9. Appeals. – (1) Any person aggrieved by the orders of the prescribed authority under sub-section (2) of section 6 or under sub-section (3) of section 6A or under subsection (3) of section 7 may appeal to the Collector of the district in which the land is situated, and if the land is situated in more than one district the Collector of the district in which the major portion of the land is situated:
Provided that no such appeal shall lie unless the tax has been paid.
(2) The appeal shall be in the prescribed form and shall be verified in the prescribed manner and shall be accompanied by a fee of five rupees.
(3) The appeal shall be presented within thirty days of the receipt of the order appealed against, but the appellate authority may admit an appeal after the expiration of the period of aforesaid if it is satisfied that the appellant had sufficient cause for not presenting the appeal within that period.
(4) The appellate authority may, after giving the prescribed authority and the appellant an opportunity of being heard, pass such orders thereon at it thinks fit.
(5) The order of the appellate authority shall be communicated to the appellant and to the prescribed authority.
(6) The order of the appellate authority shall, subject to the provisions of section 10 and section 11, be final and shall not be called in question in any court of law.
(7) Where the amount of basic tax or tax under the provisional assessment paid is in excess of the amount due under the order in appeal such excess shall be refunded to the person entitled thereto.
10. Reference to District Court. – (1) subject to such conditions and limitations as may be prescribed, the assessee may, within thirty days of the date upon which he is served with notice of an order under sub-section (4) of section 9, require the appellate authority to refer to the District Court any questions of law arising out of such requisition, and the appellate authority may, within sixty days of the receipt of such requisition ,draw up a statement of the case and refer it to the District Court.
(2) If the District Court is not satisfied that the statements in a case referred under this section are sufficient to enable it to determine the question raised thereby, the Court may refer, the case back to the appellate authority to make such additions thereto or alterations therein as the court may direct in that behalf.
(3) The district court upon the hearing of any such case shall decide the questions of law raised thereby and shall deliver its judgment thereon containing the grounds on which such decision is founded and shall send a copy of such judgment under the seal of the court to the appellate authority which shall pass such orders as are necessary to dispose of the case conformably to such judgment.

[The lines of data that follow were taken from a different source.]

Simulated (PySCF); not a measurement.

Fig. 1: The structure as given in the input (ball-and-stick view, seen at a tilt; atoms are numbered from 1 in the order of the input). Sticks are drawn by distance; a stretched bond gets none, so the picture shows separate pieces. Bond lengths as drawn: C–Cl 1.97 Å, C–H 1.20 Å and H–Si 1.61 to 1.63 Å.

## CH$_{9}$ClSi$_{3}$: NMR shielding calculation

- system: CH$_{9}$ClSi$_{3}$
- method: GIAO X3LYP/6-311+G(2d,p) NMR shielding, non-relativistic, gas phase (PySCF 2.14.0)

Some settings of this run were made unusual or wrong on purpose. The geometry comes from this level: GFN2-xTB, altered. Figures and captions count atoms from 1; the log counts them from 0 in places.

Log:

(4) The decision of the District Judge on such reference shall be final.
(5) Notwithstanding that a reference has been made under this section to the District Court, basic tax shall be payable in accordance with the assessment made in the case:
Provide that if the amount of assessment is reduce as a result of such reference the amount overpaid shall be refunded.
(6) For the purposes of this section , “District Court” means the District Court having jurisdiction over the area in which the land on which basic tax has been levied is situate.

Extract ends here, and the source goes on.